But maybe if they can't hit they're wasting sublime pitching.

Nope.

The Yanks are 24th in ERA, 23rd in batting average against, 20th in runs allowed, and 19th in saves.

The Yankees were relying on some of their blessed arms to finally flower. But the pitching firm of Eovaldi, Pineda & Severino has, well, stunk. Masahiro Tanaka is the only starter with an ERA under 3.00. Or 4.00. Or even 5.00, for that matter.

The good news is the calendar just flipped from April to May, so there's an eternity to turn this around. But how? Worse than the numbers is the solemn sense that these Yankees are the real Yankees.

What studs are racing to get here? The concern over the 2016 iteration is it's an old, injury-addled club that doesn't have enough young talent to bull through six months of grueling baseball. So if the Yanks are tanking already, how will it get better?

The masthead still reads the same: Alex Rodriguez. Mark Teixeira. Carlos Beltran. Jacoby Ellsbury. Old, old, old, and brittle. A-Rod is good for a big game -- once a week. Tex is batting .225. And while he's a notoriously slow starter, he also just turned 36. Beltran is the best of the group, with a .250 BA and a whopping four homers. (He also leads the lineup in strikeouts.)

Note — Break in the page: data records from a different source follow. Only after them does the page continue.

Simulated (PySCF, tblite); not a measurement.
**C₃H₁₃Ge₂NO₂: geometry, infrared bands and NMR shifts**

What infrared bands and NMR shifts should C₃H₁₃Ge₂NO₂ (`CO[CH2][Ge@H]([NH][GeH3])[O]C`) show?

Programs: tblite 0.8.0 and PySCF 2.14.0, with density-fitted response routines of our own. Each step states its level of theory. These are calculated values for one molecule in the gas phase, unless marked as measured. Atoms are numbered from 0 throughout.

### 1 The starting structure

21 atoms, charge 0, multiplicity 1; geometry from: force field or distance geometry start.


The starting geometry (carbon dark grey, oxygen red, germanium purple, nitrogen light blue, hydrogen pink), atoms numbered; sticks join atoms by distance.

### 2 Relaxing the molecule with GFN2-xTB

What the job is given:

Pundits are already wondering how the Yanks can ship Ellsbury, who is just in Year 3 of that disastrous, seven-year deal, to anyone who will take him. Some folks wonder why the Fenway faithful still boo Ellsbury. Indeed, not only did he help Boston win two titles, he has formed a financial anvil around the Yankees' neck. If anything, they should throw a parade for the diminished outfielder.

Manager Joe Girardi talks in baseball platitudes, because he has to. He believes in the grind, that putting one foot in front of the other will yield the old results. But this isn't the old club. For nearly 20 years, we've had some comfort in the fact that the Yankees always had the horses. It was just a matter of when they'd hit their stride.

For the nearly 1 million Comcast customers who can't get the YES Network, perhaps you should consider it an accidental blessing. For watching the this team is about as fun as reruns of the A-Team.